Monday, Aug. 14, 1944

Under the Emperor's Nose

Admiral Shigetaro Shimada, the chubby, cherry-lipped little man who had steered Japan's Navy through its worst defeats, was sacked again. Already out of the Cabinet (Navy Minister), he was dropped from his No. 2 job: Chief of Naval Staff. His successor: Admiral Koshiro Oikawa, wealthy aristocrat and former mentor of the Emperor (1915-22).

The meaning of all this, so far as outsiders could divine, was that the new Jap Cabinet and new Supreme War Council had thrown ex-Premier Tojo's China-first policy out the window. With high hopes for Oikawa as a brilliant strategist, they were preparing to meet the U.S. threat from east and south.

Strike One on Oikawa. Before Oikawa, who self-consciously calls war an art, had time to prove his artistry, the U.S. Pacific Fleet had humiliated him even more than his predecessors had been. A fast carrier task force bored into the Bonin Islands--closer to Tokyo than ever before--destroyed a Jap convoy and plastered Empire military and naval works less than 600 miles from Imperial Headquarters.

Carriers stood off the Bonins to send off aircraft which swooped upon the big, heavily escorted convoy. They sank four cargo ships, three naval escort craft, four barges. Then, for the first time in the new island campaign, U.S. surface ships closed in for the kill with their guns. They sank a large destroyer, a cargo ship, other miscellaneous items of Oikawa's auxiliary navy.

Then the airmen struck again, sank one more escort vessel, two small craft, and fired a light cruiser, which they left burning satisfactorily. U.S. losses: 16 planes, 19 airmen.

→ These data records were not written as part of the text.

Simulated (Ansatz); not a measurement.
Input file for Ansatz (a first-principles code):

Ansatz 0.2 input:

Guess Which, Oikawa. On the Bonin strike, Jap shore establishments caught it, too. From Muko Jima, 580 miles from Tokyo, all the way down the 80-mile chain, cruisers and destroyers thoroughly and thoughtfully shelled every Jap base that looked worthwhile.

Admiral Oikawa could try to figure it out. Was this just a raid? Or did it mean that Americans were dropping their plan to take the Philippines in favor of a drive up through the Bonins? Or were they going to fight both ways at once?